For such an ideal table, (if the probabilities of your data set fit to the fractions you want), you can pick random samples - random samples per variant or a specific number of samples per variant - or a combination of all 3 ...
you will always get the subgroups with the requested fraction (1/2, 1/3, 1/3 and 1/5)
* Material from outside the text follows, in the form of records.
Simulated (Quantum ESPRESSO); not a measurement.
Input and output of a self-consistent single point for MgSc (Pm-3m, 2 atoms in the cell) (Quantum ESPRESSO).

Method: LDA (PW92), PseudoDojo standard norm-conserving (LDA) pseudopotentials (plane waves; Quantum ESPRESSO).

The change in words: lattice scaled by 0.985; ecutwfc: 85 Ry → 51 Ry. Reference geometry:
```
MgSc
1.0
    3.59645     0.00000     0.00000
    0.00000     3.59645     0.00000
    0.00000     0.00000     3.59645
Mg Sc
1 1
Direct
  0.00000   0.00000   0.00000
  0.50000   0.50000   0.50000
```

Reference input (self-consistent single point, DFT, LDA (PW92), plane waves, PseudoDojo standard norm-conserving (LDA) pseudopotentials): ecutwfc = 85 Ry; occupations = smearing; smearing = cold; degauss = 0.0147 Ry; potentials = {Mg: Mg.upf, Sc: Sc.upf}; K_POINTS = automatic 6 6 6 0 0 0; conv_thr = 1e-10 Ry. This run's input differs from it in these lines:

// random sampling : full data set
if(not(current data table() << has column ("cum_prob")),New Column( "cum_prob",
Formula(
Col Rank( random uniform()) / (
Col Number( 1 ))
)
));
// random sampling : per variant
if(not(current data table() << has column ("cum_prob_indiv")),New Column( "cum_prob_indiv",
Formula(
tmp = random uniform(); // tmp =1; // **)
Col Rank( tmp, :gender, :income, :region, :age ) / (
Col Number( tmp, :gender, :income, :region, :age ))
)
));
// force ratios: 1/2, 1/3, 1/3, 1/5
if(not(current data table() << has column ("rank_indiv")),
New Column( "rank_indiv",
Formula( Col Rank( random uniform(), :gender, :income, :region, :age ) )
));
Graph Builder(
Size( 518, 448 ),
Show Control Panel( 0 ),
Graph Spacing( 4 ),
Variables( X( :gender ), X( :income ), X( :region ), X( :age ) ),
Elements( Position( 1, 1 ), Bar( X, Summary Statistic( "N" ) ) ),
Elements( Position( 2, 1 ), Bar( X, Summary Statistic( "N" ) ) ),
Elements( Position( 3, 1 ), Bar( X, Summary Statistic( "N" ) ) ),
Elements( Position( 4, 1 ), Bar( X, Summary Statistic( "N" ) ) ),
Local Data Filter(
Title( "how many samples do you want ? " ),
Add Filter(
columns( :cum_prob, :cum_prob_indiv, :rank_indiv )
)
)
);
**) instead of using CDFs with random uniform(), one can randomizing the row order and use CDFs of "1".